The world just can’t get enough chocolate.

With “tremendous” demand in emerging markets looking set to continue this season, the world’s third-largest cocoa processor is projecting a sharply smaller global surplus. Excess cocoa supplies that reached a record last season will probably drop to about 50,000 metric tonnes, said Gerry Manley, head of cocoa at Olam International Ltd.

Demand has picked up in Asia particularly, where countries including the Philippines, Indonesia, India and China are consuming more cocoa powder used in products like cookies and ice-cream, Manley said. And while West African growers may reap a second year of bumper crops, top producer Ivory Coast is unlikely to repeat last season’s record harvest.



“We are very positive on demand,” Manley said in an interview at the company’s London offices Thursday. “We are seeing good demand for cocoa powder across the world, but mainly emerging markets are in a leading position there.”

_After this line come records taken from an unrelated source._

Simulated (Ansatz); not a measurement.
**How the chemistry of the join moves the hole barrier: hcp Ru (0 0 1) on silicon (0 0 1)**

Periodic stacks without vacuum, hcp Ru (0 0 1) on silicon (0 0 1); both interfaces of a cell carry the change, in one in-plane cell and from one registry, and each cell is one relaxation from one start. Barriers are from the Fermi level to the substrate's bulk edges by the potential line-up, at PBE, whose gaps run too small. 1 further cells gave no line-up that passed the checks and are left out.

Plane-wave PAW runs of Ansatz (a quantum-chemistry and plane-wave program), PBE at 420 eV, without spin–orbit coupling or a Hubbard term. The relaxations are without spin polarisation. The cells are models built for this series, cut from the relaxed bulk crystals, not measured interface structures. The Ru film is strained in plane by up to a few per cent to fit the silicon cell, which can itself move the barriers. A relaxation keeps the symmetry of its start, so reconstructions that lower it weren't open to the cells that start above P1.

Benchmark cocoa futures traded in London tumbled 23 percent last year, the biggest decline since 2011 as output climbed to a record in Ivory Coast, while Ghana – the No. 2 grower – also reaped a big crop. The large African harvests helped push the global surplus to 371,000 tonnes, according to estimates from the Abidjan-based International Cocoa Organisation.

This season, global cocoa processing will probably rise by more than 3 percent, Manley said – adding that the forecast is conservative. Processing exceeded 5 percent growth in 2016-17. About 8,000 new products were launched in the confectionery market last year, Manley said.

Lower costs are boosting demand, with the global chocolate confectionery market expanding 2.3 percent in the three months to June and 2.2 percent the following quarter, the world’s top cocoa processor Barry Callebaut AG said earlier this month – citing data from analytics firm Nielsen. The rebound came after at least six consecutive quarters of contractions.

Underestimating Growth

Changing consumer habits means some traders may be underestimating growth. Trends including online shopping, as well as the rise of artisan shops and bakeries, are often missed by traditional data sources, Manley said.

Global cocoa powder demand is forecast to grow at 5 percent, and Olam is looking to capitalise on that. The Singapore-based company is investing to increase its capacity to mill cocoa-cake into powder in Asia, and is also planning a new milling facility just outside Chicago, Manley said. The factory should be commissioned later this month.

Demand for cocoa butter and cocoa liquor, used to make chocolate bars, is also growing and the market is tight despite last season’s record surplus, Manley said. That has helped boost cocoa-processing margins, with the so-called combined ratio — the price of cocoa products relative to beans — reaching the highest in more than a decade this year, according to KnowledgeCharts.

“There’s a lot of cocoa available today that’s not of the quality which we can put through our processing factories, nor can chocolate industries use it,” Manley said. “What we have seen – and it follows on from the El Nino year, is a destruction in quality and a reduction in fat content of beans – is an increase in free-fatty-acid levels, which have served to deteriorate much of the cocoa that’s in the surplus figures today.”

“Extraordinarily” good weather will probably ensure a large crop of 1.9 million to 1.95 million tonnes in Ivory Coast this season – down from over 2.1 million tonnes last season, Manley said. Ghana production is forecast at little change with 800,000 tonnes, while output will decline in Ecuador, Peru – and the Dominican Republic which was hit by hurricanes earlier this year.

There has been very little smuggling between Ivory Coast and Ghana, partly due to better border controls, Manley said. Olam doesn’t currently see a need for concern this year about the Harmattan – the dry desert wind that usually blows from December and can damage cocoa pods.

“We’ve had extremely good weather, otherwise this could have equally been a deficit year,” Manley said. “We do believe low prices will curtail production, and we do believe there’s only so much further that Ivory Coast can grow.”

While a second year of surpluses will probably keep cocoa prices range-bound, macro events could force speculators to cover their short positions. Speculators have been betting on falling cocoa prices in London for more than a year, data from the ICE Futures Europe exchange show.

“Since the beginning of 2017, we’ve seen a much sharper correlation between the gross short in cocoa and the gross short in the wider agricultural complex, especially softs,” Charles Leslie, at trader at Olam in London said in the same interview. “There’s much greater macro influence on cocoa, which is probably the major risk to the upside.”

Olam became the world’s third-largest cocoa processor after acquiring a unit of Archer-Daniels-Midland Co. in 2015. The company has been consolidating operations and is in the process of moving people from an office in Switzerland to the Netherlands, where one of the factories is located.

“We are in a stronger position today, because one of the weaknesses we had is that we’ve always been very good only on supply,” Manley said. “Today, we have a much better understanding of demand.”